I spent a considerable part of this Sunday morning reading the latest issue of the New Yorker Magazine (a particularly excellent issue, I might add), and as my lens on life is clearly psychological, I could not help but note that in every article, the psychology of the actors was the prevalent (if not always mentioned) topic at hand. Be it in regards to the Dalai Lama’s form of leadership and consultation of oracles in order to make decisions, or Mark Zuckerberg’s desire to be a part of the in-crowd and struggle with understanding power that led him to create Facebook, one can note the personal psychology that moves each of us in different directions and — often without our conscious choice — rules our lives.
This fact was most apparent in the story about Rachel Yould entitled The Scholar, by Jeffrey Toobin. Rachel was a beautiful, charismatic and brilliant young woman. She was extremely high achieving in seemingly everything she did throughout her young career, but she then seemingly reached a point where she was unable to accomplish her goals and began investing only in acting-as-if, with greater and greater plans set for herself and her future and less and less actually achieved.

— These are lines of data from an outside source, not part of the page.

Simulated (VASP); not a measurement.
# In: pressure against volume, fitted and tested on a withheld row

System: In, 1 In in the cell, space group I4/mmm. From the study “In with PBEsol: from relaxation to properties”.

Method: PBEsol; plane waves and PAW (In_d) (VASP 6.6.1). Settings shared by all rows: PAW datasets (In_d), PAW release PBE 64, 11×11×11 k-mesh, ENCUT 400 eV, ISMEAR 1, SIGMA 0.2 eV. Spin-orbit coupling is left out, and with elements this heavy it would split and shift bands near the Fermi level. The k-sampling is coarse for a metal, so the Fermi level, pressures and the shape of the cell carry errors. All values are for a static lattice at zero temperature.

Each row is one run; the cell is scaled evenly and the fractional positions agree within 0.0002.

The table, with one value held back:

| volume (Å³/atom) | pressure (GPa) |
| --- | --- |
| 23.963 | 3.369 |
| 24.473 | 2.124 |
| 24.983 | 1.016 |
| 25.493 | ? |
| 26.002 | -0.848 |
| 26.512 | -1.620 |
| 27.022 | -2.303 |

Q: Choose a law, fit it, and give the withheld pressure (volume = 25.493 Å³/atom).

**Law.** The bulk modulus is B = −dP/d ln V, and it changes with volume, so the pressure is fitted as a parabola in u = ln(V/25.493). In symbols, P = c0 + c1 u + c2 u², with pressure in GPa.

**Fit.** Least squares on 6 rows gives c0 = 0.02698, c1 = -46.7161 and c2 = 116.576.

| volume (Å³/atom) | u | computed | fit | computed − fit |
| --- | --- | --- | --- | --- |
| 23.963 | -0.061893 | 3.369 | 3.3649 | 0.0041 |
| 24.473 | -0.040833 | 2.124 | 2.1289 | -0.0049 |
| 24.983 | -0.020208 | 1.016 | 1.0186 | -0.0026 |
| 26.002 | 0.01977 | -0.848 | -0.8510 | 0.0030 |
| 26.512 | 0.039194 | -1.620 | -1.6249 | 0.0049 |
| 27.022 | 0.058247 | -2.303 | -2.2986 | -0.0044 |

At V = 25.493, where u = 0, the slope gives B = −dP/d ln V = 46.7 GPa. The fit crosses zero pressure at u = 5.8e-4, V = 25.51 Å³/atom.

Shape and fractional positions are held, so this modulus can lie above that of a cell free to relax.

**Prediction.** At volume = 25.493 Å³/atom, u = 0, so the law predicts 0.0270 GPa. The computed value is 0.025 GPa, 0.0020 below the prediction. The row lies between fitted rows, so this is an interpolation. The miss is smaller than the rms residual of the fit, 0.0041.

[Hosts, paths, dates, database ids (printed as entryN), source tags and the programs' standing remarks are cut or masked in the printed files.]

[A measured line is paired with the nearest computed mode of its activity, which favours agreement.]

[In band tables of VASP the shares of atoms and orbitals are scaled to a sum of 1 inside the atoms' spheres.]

While at Oxford, Yould struggled to complete even chapters of her dissertation, failed to impress her professors, and began to conceive of schemes by which she could borrow more and more money from the US government in student loans while continuing to press forward on her ambitions. Living off of enormous debt, she resurrected a journal called the Oxford International Review and found her way into interview a number of esteemed international players, including Colin Powell, Madeleine Albright, Hamid Karzai, Norman Schwarzkopf, and Wesley Clark. But, as Toobin reports, the O.I.R never amounted to much beyond a confused, bloated publication, overflowing at every end from un-edited material and ideas of grandeur. As Yould’s now ex-husband comments: “She had very big plans for O.I.R., and I don’t really understand what those plans were. She just blew it way out of proportion. I saw it as a scholarly journal, but then she wanted [to] take it further into an organization where students from around the world had a change to get together and share thoughts. I didn’t get it.”
The story continues into various layers of complication. Ultimately, she is jailed for having defrauded the government out of hundreds of thousands of dollars, while also weaving a story of having suffered horrific abuse at the hands of her father. (I do not want to diminish the possibility that her accusations against her father are true, though as Toobin paints it, it seems unlikely.)
What I am compelled by is the tragic personality type that can be extraordinarily brilliant, pretty and charming, and clearly capable of accomplishing a great deal, and yet also a fraud twisted-up in her own stories and accusations, and without any close companions or true relationships. (How many of the people whom we look-up to or whose accomplishments we admire are examples of this type?) Toobin nails her psychological landscape perfectly: “With ferocious intensity, Rachel strove first for accomplishments, then merely connections, and, finally, just status, and she made no lasting friends along the way.
In my thesis on early ego development, I argued that this personality type in adulthood is the result of an ego that is not fully formed in childhood and not fully differentiated from the unconscious. Thus, the ego has incredible access to that part of the Self in which everything is possible and almost magical, and the person is charming, artistic, intelligent and talented, invariably referred to as charismatic. But when it comes to true human relationships and to building a solid life for the long-term, the individual does not have enough of a core identity or self-confidence to accomplish those tasks.
As analyst Marie-Louise von Franz (1980) wrote, rather than the ego complex shutting itself away from Self to move into the first half of life from childhood as is developmentally appropriate, for individuals in this borderline state,
the process is disturbed and consequently the ego does not polarize away from the rest of the unconscious personality, but gets vaguely mixed up with it, and then you have a strange personality, either childish or very wise, more or less conscious than other people, and hopelessly unconscious too. (pp. 79-80)
Individuals stuck at this point of ego development therefore may seem to have it all together and receive acclaim for their accomplishments, but after years pass it will come to light that their accomplishments were based on endless debt and their life is littered with failed relationships. It is as if one takes a loan from life and it is not until years pass under the guise of a well-established persona that one’s life catches up with them.
As the story of Rachel’s failed publication suggests to me, there is a secretly harbored and well-entrenched belief of grandeur and the sense that in the future, all disbelievers will be proved wrong. Again, von Franz (1981) characterizes this state perfectly (in discussing the ego of a particular kind of man):
[There] is often, to a smaller or greater extent, a savior or Messiah complex, with the secret thought that one day one will be able to save the world; that the last word in philosophy, or religion, or politics, or art, or something else will be found. This can progress to be a typical pathological megalomania, or there may be minor traces of it in the idea that one’s time “has not yet come.” The one situation dreaded throughout by such a type of man is to be bound to anything whatsoever. There is a terrific fear of being pinned down, or entering space and time completely, and of being the one human being that one is. (p. 2)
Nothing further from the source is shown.